The Writers Almanac says, “At the time, most science fiction stories were full of gimmicks and imaginary machines that had no relationship to actual science. Heinlein was one of the first science fiction authors to look at the world the way it was and try to imagine how it might actually look in the future. And he tried to make sure that all the imaginary technology in his stories could really work. He wrote about things like atomic bombs, cloning, and gay marriage years before they became realities. And he was one of the first writers to imagine how space travel could actually be accomplished.”
I read plenty of sci-fi when I was a kid, especially Heinlein and Silverberg. The books for kids tended to feature boys in space with slide rules. Once I ran out of their books in the children’s section, I ventured upstairs to the adult section and checked out their books there.

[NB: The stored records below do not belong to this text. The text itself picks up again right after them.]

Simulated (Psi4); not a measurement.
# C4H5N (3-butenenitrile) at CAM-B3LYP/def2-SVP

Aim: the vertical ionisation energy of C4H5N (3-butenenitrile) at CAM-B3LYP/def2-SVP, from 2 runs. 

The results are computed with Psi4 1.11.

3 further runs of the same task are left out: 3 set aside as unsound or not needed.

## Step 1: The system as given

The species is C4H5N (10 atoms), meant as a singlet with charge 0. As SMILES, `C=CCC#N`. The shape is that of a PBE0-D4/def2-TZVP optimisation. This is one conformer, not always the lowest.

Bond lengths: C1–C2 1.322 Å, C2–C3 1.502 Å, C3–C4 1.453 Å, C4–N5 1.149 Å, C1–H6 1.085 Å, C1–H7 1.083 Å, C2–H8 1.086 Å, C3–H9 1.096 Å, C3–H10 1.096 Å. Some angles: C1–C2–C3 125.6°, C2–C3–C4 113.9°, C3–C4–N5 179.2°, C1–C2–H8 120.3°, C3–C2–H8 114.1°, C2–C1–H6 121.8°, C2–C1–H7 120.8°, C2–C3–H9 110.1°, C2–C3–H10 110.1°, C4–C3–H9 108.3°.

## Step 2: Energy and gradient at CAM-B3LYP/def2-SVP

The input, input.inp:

What an eye-opener! The characters all had a lot of sex, not necessarily of the one man-one woman variety. I still remember the premise of I Will Fear No Evil, about a dying male billionaire who has his brain transplanted into a donor – who turns out to be his beautiful secretary, killed in an accident. One of the questions the book grapples with is who the main character should be having sex with: the beautiful nurse, his old business partner who thinks he looks pretty damn good now in the secretary’s body, etc. (Heinlein’s answer: everybody). It did get me thinking about how sexual conventions were kind of arbitrary.
Did you ever read an author as a kid who wrote completely different books for adults?